CLAUDIUS, MARCUS AURELIUS, surnamed Gothicus, Roman emperor A.D. 268–270, belonged to an obscure Illyrian family. On account of his military ability he was placed in command of an army by Decius; and Valerian appointed him general on the Illyrian frontier, and ruler of the provinces of the lower Danube. During the reign of Gallienus, he was called to Italy in order to crush Aureolus; and on the death of the emperor (268) he was chosen as his successor, in accordance, it was said, with his express desire. Shortly after his accession he routed the Alamanni on the Lacus Benacus (some doubt is thrown upon this); in 269 a great victory over the Goths at Naïssus in Moesia gained him the title of Gothicus. In the following year he died of the plague at Sirmium, in his fifty-sixth year. He enjoyed great popularity, and appears to have been a man of ability and character.

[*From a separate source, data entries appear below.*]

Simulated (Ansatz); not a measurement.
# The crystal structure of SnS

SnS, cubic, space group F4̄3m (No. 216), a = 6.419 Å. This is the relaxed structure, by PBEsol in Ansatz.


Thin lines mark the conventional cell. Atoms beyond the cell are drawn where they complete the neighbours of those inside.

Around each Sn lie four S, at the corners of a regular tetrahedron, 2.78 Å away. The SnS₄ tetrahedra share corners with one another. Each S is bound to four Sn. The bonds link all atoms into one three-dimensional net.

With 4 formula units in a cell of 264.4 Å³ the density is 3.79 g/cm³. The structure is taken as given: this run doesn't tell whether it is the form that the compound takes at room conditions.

His life was written by Trebellius Pollio, one of the Scriptores Historiae Augustae; see also Zosimus i. 40-43, the histories of Th. Bernhardt and H. Schiller, and special dissertations by A. Duncker on the life of Claudius (1868) and the defeat of the Alamanni (Annalen des Vereins für nassauische Altertumskunde, 1879); Homo, De Claudio Gothico (1900); Pauly-Wissowa, Realencyclopädie, ii. 2458 ff. (Henze).